What Is Manning's Equation?
Manning's equation is the most widely used empirical formula in hydraulics for estimating the velocity and discharge of water flowing in an open channel under uniform, steady, gravity-driven conditions. It applies to rivers, canals, storm drains, culverts, and pipes flowing partly full. This calculator uses SI (metric) units, where the conversion factor k equals 1.0.

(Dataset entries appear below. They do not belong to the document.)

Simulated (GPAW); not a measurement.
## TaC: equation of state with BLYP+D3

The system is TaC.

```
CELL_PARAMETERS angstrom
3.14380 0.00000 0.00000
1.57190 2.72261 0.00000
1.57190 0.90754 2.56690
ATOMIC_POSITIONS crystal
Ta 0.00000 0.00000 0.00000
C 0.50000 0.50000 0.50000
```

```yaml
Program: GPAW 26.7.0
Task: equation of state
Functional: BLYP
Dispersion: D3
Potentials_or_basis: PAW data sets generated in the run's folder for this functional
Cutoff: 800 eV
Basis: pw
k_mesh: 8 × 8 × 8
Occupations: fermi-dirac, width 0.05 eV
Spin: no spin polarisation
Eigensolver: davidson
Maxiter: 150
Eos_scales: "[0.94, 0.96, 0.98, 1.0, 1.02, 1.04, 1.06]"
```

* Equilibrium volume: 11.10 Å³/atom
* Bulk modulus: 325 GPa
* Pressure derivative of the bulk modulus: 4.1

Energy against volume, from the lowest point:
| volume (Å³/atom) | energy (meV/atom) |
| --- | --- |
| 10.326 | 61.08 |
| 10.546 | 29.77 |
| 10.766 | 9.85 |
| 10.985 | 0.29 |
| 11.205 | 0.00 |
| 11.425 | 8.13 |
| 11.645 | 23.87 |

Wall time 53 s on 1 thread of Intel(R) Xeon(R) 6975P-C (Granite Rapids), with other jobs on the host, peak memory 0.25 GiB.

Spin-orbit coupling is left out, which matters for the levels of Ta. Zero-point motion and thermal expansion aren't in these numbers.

How to Use This Calculator
Enter four values: Manning's roughness coefficient n (a dimensionless surface-friction factor, e.g. ~0.013 for concrete, ~0.035 for natural streams), the cross-sectional flow area A in m², the wetted perimeter P in metres (the length of channel boundary in contact with water), and the channel slope S as a dimensionless gradient (rise over run, e.g. 0.001). The calculator returns velocity, discharge, and the hydraulic radius.
The Formula Explained
Velocity is computed as $$V = \frac{k}{n} \cdot R_h^{2/3} \cdot S^{1/2}$$ where the hydraulic radius \(R_h = \frac{A}{P}\). Discharge is then \(Q = V \cdot A\). Lower roughness, larger hydraulic radius, and steeper slope all increase velocity. Because the slope term is square-rooted, doubling the slope only raises velocity by about 41%.
Worked Example
For a channel with \(n = 0.013\), \(A = 2\ \text{m}^2\), \(P = 3\ \text{m}\), \(S = 0.001\): \(R_h = \frac{2}{3} = 0.6667\ \text{m}\). \(R_h^{2/3} = 0.6667^{0.6667} \approx 0.7631\). \(\sqrt{0.001} \approx 0.031623\). $$V = \frac{1}{0.013} \times 0.7631 \times 0.031623 \approx 1.856\ \text{m/s}$$ $$Q = 1.856 \times 2 \approx 3.713\ \text{m}^3/\text{s}$$
FAQ
What value of k should I use? Use \(k = 1.0\) for SI/metric units (as this tool does) and \(k = 1.486\) for US customary units (feet/seconds).
What is the wetted perimeter? It is the length of the channel cross-section boundary that is in contact with the flowing water — it excludes the free water surface.
Does this work for full pipes? Manning's equation works for open channel and partially-full pipe flow; for pressurized full-pipe flow use Darcy-Weisbach or Hazen-Williams instead.